Invitation
Balvant Parekh Centre cordially invites you to a Lecture by
Professor R. Radhakrishnan titled “The Many and the One: Phenomenology and
Politics” on Saturday, 8 February 2014 at 4 pm at the Centre. This Lecture is part of Balvant Parekh Distinguished
Lecture Series instituted by the Centre.
Summary
of the Lecture
Aakasaath
patitham thoyam
Yatha gacchathi saagaram
Sarva deva namaskaraha
Keshavam prathigacchathi.
Yatha gacchathi saagaram
Sarva deva namaskaraha
Keshavam prathigacchathi.
So goes a Sanskrit shloka in the utopian hope that the
clamor of the many can be reconciled with the serenity of the preexisting One.
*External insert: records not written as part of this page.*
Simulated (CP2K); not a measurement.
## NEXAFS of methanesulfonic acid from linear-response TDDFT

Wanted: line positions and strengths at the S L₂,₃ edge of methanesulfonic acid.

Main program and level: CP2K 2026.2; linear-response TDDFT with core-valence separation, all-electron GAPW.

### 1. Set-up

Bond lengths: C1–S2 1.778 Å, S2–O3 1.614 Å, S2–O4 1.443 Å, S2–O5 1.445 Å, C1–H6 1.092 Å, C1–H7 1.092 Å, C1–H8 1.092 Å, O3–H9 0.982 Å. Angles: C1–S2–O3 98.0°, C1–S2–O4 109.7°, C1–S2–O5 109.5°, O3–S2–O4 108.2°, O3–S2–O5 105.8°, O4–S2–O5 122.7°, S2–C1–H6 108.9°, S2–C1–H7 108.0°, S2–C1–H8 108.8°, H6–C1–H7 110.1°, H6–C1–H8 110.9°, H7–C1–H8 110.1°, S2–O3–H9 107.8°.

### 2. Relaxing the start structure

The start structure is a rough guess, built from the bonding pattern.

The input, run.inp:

Is this aspiration theological or secular; Hindu or generically religious:
denominational or denominational; philosophical or political? My
objective in this lecture is to revisit the One-Many problematic on a double
register: phenomenology and politics. If phenomenology is solicitous of
existential differences and heterogeneity, the language of politics insists on
the production of the imprimatur of the One. The polemical question is which
One? Under what conditions is the mantra "Unity in Diversity" a
genuine article of faith and knowledge, and when does it degenerate into an
inane or virulent shibboleth? Routing my argument through the multiplicity
of languages (Derrida, Benjamin) and the precarious fate of secularism in India and elsewhere
(Tagore, Gandhi, Bharucha, Said, Connolly, Nandy, Chatterjee), I will endeavor
to rework the critical tension between Home and World, between phenomenology
and politics. My hope is to animate the "between" as a category of
ethico-political persuasion.
R.
Radhakrishnan
R. Radhakrishnan is Chancellor's Professor of
English and Comparative Literature at the University
of California , Irvine ,
and is considered one of the leading postcolonial theorists and literary
critics in the United States .
Radhakrishnan is also noted as a translator and poet of Tamil as well as a
master of English and English literary criticism. His works include History, the Human, and
the World Between, Theory
in an Uneven World, Diasporic Mediations: Between Home and Location, Between Identity
and Location: The Cultural Politics of Theory, Edward Said: A Dictionary. He
is also the editor/coeditor of Theory as
Variation, Transnational South
Asians: The Making of a Neo Diaspora (with Susan Koshy), Theory After Derrida (with Kailash
Baral), and guest editor of a special issue of Modern Fiction Studies. Author of a volume of poems in
Tamizh, Negizschhi Oru Nigazcchi Alla,
he is also the translator of contemporary Tamizh fiction into English.
Winner of a number of fellowships including the Fulbright, he has
published extensively in academic journals and collections of essays. His next
forthcoming volume is a collection of essays, When is the Political?
address : Balvant Parekh Centre for
General Semantics and Other Human Sciences
C-302
Siddhi Vinayak Complex, Behind Baroda
Railway Station (Alkapuri Side)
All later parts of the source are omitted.